United Microelectronics Corp (UMC, 聯電), the world’s second-biggest maker of customized chips, could get out of the red this year as stronger-than-expected August sales heralded a more resilient recovery in the second half on better operating efficiency and lean inventory, analysts said yesterday.
Credit Suisse semiconductor analyst Randy Abrams yesterday raised his revenues and earnings forecast for UMC’s third and fourth quarters, which could bring the chipmaker’s bottom line this year to earnings of NT$1.08 billion (US$3.3 million), rather than the NT$822 million in losses he initially forecast.
“We believe the company will grow 3 percent month-on-month in September, bringing revenue growth to 20 percent quarter-on-quarter [in the current quarter],” Abrams said in the report.
UMC projected on July 29 that its revenues could grow by as much as 15 percent this quarter from NT$22.63 billion in the second quarter, after the company reported a surge of 108.8 percent in second-quarter revenues from NT$10.84 billion in the first quarter.
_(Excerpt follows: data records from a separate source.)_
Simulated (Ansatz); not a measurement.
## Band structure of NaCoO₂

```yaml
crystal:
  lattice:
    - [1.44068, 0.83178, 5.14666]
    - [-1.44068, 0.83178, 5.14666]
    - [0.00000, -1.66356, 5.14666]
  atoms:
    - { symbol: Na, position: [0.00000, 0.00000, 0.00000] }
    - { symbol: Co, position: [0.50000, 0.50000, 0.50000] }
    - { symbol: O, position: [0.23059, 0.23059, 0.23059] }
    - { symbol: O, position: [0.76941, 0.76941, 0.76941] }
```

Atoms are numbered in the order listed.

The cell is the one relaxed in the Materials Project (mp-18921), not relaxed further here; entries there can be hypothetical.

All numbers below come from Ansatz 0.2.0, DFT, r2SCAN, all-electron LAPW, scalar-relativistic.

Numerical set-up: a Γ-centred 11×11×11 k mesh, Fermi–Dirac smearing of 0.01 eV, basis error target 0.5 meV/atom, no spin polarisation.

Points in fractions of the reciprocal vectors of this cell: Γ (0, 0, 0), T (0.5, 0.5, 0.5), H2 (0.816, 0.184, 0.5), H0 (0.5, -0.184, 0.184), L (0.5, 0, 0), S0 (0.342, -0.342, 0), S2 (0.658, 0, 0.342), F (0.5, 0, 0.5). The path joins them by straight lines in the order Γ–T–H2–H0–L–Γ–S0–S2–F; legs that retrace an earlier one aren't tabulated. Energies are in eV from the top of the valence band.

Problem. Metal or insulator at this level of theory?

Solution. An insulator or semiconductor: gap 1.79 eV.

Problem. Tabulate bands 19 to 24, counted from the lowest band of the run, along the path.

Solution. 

At the time, UMC chief executive officer Sun Shih-wei (孫世偉) said that third-quarter wafer shipments would rise between 8 percent and 10 percent from the second quarter, while average selling prices (ASP) would advance 5 percent quarter-on-quarter.
“Through August, UMC has booked 69 percent of its revenue forecast of a 15 percent quarter-on-quarter growth. We believe the company will grow 3 percent month-on-month in September, bringing revenue growth of 20 percent quarter-on-quarter,” Abrams said in the report.
Abrams also raised its fourth-quarter revenue forecast to zero growth from a previous estimate of a 7 percent quarter-on-quarter decline.
“Lean semiconductor inventory and downstream builds are lifting the fourth quarter,” he said.
Citigroup analyst Andrew Lu (陸行之) also adjusted upward his earnings forecast for UMC to NT$0.04 per share this year, from a loss of NT$0.21 per share, factoring in a better third-quarter performance and a more moderate fourth-quarter downturn.
“Demand is strong at all 12-inch fabs and 0.13-micron and 0.18-micron technologies at our 8-inch fabs,” Lu said in a report issued on Tuesday, adding that Taiwanese chip designers were showing stronger demand than others.
UMC, however, could be more exposed to market share losses and pricing cuts — resulting from the integration of contract chipmaker Chartered Semiconductor Manufacturing Inc and Globalfoundries — than bigger rival Taiwan Semiconductor Manufacturing Co (TSMC, 台積電) over the next two to three years, Lu said in the report.
Commenting on industry competition, Abrams said the alliance between TSMC and IBM to consolidate foundry resources would not pose an imminent threat to UMC.
Lu retained his original rating on UMC at “sell” and Abrams reiterated a “neutral” rating.
Shares of UMC and TSMC fell 0.93 percent and 1.12 percent to NT$16 and NT$62 respectively, underperforming the benchmark TAIEX index, which lsot 0.87 percent.